Some things about planets are constants. Most of them form around stars and stay in their orbit. Some get cut loose for a variety of reasons and become rogues. A few get too close to black holes and get sucked into the abyss. Then there’s blanets. What are blanets? Get ready to meet the bravest planets in the universe.

“In Wada, Tsukamoto, and Kokubo (2019), we proposed for the first time that a new class of planets, blanets (i.e., black hole planets), can be formed around supermassive black holes (SMBHs) in the galactic center. Here, we investigate the dust coagulation  processes and physical conditions of the blanet formation outside the snowline in more  detail, especially considering the effect of the radial advection of the dust aggregates.”

Keiichi Wada, Yusuke Tsukamoto and Eiichiro Kokubo are Japanese space researchers and university professors who have updated their 2019 paper on stuff that is seen around supermassive black holes with a new study submitted to The Astrophysical Journal detailing what they’re calling a new class of exoplanets – the blanet. In particular, they have been studying the supermassive black holes found at the center of most galaxies which are usually very active, with a disc of accretion dust and gas circling around it and avoiding consumption in a game of supermassive cat and mouse. While they originally thought planets in these accretion discs had been rogue exoplanets or planets orbiting stars captured by the black hole, this new study proposes that they actually form in the disc in somewhat the same way planets form around young stars.

“Our results suggest that blanets could be formed around relatively low-luminosity active galactic nuclei during their lifetime (100 million years). The gaseous envelope of a blanet should be negligibly small compared with the blanet mass. Therefore, the system of blanets are extraordinarily different from the standard Earth-type planets in the exoplanet systems.”

By “extraordinarily different,” the team means they grow much faster into much, much more massive than star-based planets. While the growth of planets in star-orbiting accretion discs are slowed by collisions, the black hole accretion discs have a lower viscosity – i.e., less traffic – that reduces the risk of collision. Because the viscosity is even lower at the outer edges of the disc, planets out there can grow quickly to masses that are 20 to 3,000 Earth masses, reaching what is considered the upper limit of planet size but not quite large enough to become a small star instead.

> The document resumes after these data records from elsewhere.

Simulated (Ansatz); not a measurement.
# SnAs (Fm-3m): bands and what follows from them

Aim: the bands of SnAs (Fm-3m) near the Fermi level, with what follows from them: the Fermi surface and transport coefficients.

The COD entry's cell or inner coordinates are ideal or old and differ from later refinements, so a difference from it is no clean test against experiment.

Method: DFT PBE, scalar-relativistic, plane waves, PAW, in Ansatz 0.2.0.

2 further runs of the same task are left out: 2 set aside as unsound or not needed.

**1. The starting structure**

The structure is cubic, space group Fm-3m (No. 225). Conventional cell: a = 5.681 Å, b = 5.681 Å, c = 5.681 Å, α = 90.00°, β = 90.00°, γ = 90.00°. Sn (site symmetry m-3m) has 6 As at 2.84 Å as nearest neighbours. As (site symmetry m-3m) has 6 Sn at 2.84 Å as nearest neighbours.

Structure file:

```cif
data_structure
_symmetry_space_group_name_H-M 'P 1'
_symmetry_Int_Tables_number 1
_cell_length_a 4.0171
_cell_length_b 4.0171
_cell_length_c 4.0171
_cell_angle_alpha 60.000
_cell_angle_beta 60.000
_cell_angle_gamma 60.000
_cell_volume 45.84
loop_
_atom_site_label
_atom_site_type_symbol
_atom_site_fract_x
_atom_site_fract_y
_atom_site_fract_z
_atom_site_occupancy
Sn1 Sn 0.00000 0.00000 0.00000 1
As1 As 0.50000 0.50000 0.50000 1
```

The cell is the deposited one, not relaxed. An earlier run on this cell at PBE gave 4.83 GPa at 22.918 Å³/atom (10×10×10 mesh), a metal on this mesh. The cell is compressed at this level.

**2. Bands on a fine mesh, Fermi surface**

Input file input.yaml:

“The dynamical stability of such a system around a SMBH (supermassive black hole) may be an interesting subject for future studies.”

As you may have expected, these blanets can’t be seen – the study was done using models of supermassive black hole behavior. The team thinks all of this is “interesting” enough for future studies, provided they can find the grant money.

Could life exist on one of these blanets? A better question is: Why would life want to live so close to a supermassive black hole?

Because it’s there?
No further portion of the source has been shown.